Apache and hardcore content negotiation: justben

justben

Apache and hardcore content negotiation

Oct 02, 2006 23:00

Today at work, near the end of the day, I was spending a bit of brainpower figuring out how sehellenes.org should serve up its content. The site news lives in XML files. Because of the nature of the data, it's sensible to view it a particular as raw XML Atom entries or transform it into XHTML. I may even want to add a way to transform it into RSS data later, but I haven't decided on that for sure.

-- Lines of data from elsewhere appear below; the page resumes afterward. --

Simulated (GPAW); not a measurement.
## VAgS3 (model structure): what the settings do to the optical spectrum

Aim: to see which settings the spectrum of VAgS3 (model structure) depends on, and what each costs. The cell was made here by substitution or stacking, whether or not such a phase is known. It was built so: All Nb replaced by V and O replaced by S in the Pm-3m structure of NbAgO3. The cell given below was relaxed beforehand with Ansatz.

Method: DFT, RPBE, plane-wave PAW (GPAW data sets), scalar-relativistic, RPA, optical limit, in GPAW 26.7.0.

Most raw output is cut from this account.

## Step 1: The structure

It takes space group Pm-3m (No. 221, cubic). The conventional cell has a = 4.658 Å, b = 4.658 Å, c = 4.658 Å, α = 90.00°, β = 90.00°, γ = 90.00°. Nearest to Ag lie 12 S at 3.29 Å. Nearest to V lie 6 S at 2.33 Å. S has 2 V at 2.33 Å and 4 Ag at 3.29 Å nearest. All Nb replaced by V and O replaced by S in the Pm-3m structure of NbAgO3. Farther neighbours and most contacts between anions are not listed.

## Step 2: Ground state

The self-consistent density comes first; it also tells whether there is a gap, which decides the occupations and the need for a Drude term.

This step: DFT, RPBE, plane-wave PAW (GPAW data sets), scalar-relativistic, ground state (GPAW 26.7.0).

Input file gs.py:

The way I serve it up right now is wrong. Right now I have two different URIs: one for the raw Atom entries, and one for the XHTML format. I use a really grody combination of symlinks and apache Location directives to make both URIs serve up the same data in different formats. That is all kinds of wrong. The W3C's Architecture of the World Wide Web document and TimBL's Cool URIs Don't Change (and a handful of other documents I don't have bookmarked) offer lucid explanations of why the data should have only a single URI. In short, what it boils down to is that HTTP Content Negotiation was engineered specifically to address the exact situation described here: when one piece of information (a site news article for me) needs to be accessed in two or more different formats (Atom XML and XHTML for me).

And apache httpd supports content negotiation. Unfortunately the straightforward stuff that everybody (apparently) wants to do is let apache select between, for instance, two different image formats. Or maybe between HTML and CGI. The key is that in the standard implementation, each has a separate representation available on the filesystem, and apache easily negotiates which one to return to the user. The problem that I've got is that I have one representation on the filesystem. I want apache to make two different versions available, I want it to magically handle the negotiation for me, and I want at least one of those presented versions to be generated by a CGI script using the source XML as input.

Now, if I just wanted to generate XHTML from raw XML using a CGI script, I could do it with apache's URL Rewriting support. This appears to be a fairly common, straightforward thing to do. Unfortunately, no, I want to be difficult. I need content negotiation and CGI-generated data to work together in this situation, and ideally I'd like the resultant solution to be more elegant than the nasty symlinks-and-Location-directives hack that I've got wedged together right now.

I haven't finished exploring how to solve this problem yet. I'm not at the end of my rope. Honestly I haven't yet dug too deeply into it. Still, if anyone reading this happens to know someone who's already done it and might be able to offer some pointers, I'd greatly appreciate the shortcut to knowledge.

And if not? Well, I'll post my findings here as I'm able.

(LJ Spellchecker Genius of the Day: symlinks -> Somalians)

tech, geek, web